As you can see the required sample size is equal to 217, i.e., we need 217 valid responses to make an inference of the population proportion with the required Acceptable error and Confidence level. This number again assumes an Incidence and Response rate of 100%. The example suggests the population of interest has only 5000 people so it may be worthwhile to apply a correction for population size.
In the screen shot above we clicked Yes
to apply the population correction and then entered 5000 as the population size. The required number of valid responses drops only slightly from 217 to 208.
In general, the size of the population can be influential when the sample size we need (\(n\)) is large compared to the size of the total population (\(N\)). For example, if the population was only 250 people the adjusted sample size would have been 117 rather than 217.
\[ n = \frac{ z^2 \times s^2 }{ E^2 } \]
where \(n\) is the sample size, \(z\) is the z-value associated with the desired level of confidence (e.g., 1.96 for 95% confidence), \(s\) is the sample standard deviation, and \(E\) is the acceptable error. Even if you have not seen the equation above before you may recall the formula for a confidence interval:
\[ x \pm z \frac{s}{\sqrt{n}} \]
The boundaries around \(x\) are equal to \(E\), i.e., the acceptable error. Squaring both sides and rearranging terms gives the formula for sample size:
\[ E = z \frac{s}{\sqrt{n}} \; \Rightarrow \; n = \frac{ z^2 \times s^2 }{ E^2 } \]
\[ n = \frac{ z^2 \times p(1-p) }{ E^2 } \]
where \(n\) is the sample size, \(z\) is the z-value associated with the desired level of confidence (e.g., 1.96 for 95% confidence), \(p\) is the sample proportion, and \(E\) is the acceptable error. Even if you have not seen the equation above before you may recall the formula for a confidence interval:
\[ p \pm z \sqrt{ \frac{p(1-p)}{n} } \]
The boundaries around \(p\) are equal to \(E\), i.e., the acceptable error. Squaring both sides and rearranging terms gives the formula for sample size:
\[ E = z \sqrt{ \frac{p(1-p)}{n} } \; \Rightarrow \; n = \frac{ z^2 p(1-p) }{ E^2 } \]

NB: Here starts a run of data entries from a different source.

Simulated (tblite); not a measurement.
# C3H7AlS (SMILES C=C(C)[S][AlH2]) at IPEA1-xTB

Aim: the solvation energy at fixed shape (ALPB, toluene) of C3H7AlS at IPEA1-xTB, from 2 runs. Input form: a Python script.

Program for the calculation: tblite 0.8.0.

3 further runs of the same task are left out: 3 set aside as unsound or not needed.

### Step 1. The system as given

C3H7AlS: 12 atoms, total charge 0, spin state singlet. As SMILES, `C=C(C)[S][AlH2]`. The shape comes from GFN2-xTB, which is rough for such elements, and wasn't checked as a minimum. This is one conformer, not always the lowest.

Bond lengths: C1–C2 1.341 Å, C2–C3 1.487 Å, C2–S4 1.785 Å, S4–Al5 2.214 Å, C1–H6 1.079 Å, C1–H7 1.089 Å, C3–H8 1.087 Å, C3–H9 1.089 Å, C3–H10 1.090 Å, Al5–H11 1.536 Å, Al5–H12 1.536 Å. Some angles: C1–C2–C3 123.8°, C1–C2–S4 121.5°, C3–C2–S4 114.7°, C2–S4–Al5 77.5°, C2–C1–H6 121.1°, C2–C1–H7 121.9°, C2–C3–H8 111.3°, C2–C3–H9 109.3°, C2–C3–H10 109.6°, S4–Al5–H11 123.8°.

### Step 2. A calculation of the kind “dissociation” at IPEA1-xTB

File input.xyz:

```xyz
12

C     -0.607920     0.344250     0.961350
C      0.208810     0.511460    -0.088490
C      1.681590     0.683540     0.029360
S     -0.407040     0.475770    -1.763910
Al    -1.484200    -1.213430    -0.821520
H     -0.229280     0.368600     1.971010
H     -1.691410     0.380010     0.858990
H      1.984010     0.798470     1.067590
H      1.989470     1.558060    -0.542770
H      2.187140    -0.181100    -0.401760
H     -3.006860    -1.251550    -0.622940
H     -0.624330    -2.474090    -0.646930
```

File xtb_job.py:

While we can always apply a population correction, the size of the population can have a substantial impact on the required sample size when (\(n\)) is large compared to the size of the total population (\(N\)).
\[ n^* = \frac{ nN }{ n - 1 + N } \]
As an example, suppose we determine that we need to draw a sample of size 217 from a population of 5000. The the sample size adjusted for population size (\(n^*\)) would be calculated as follows:
\[ n^* = \frac{ 217 \times 5000 }{ 217 - 1 + 5000 } = 208 \]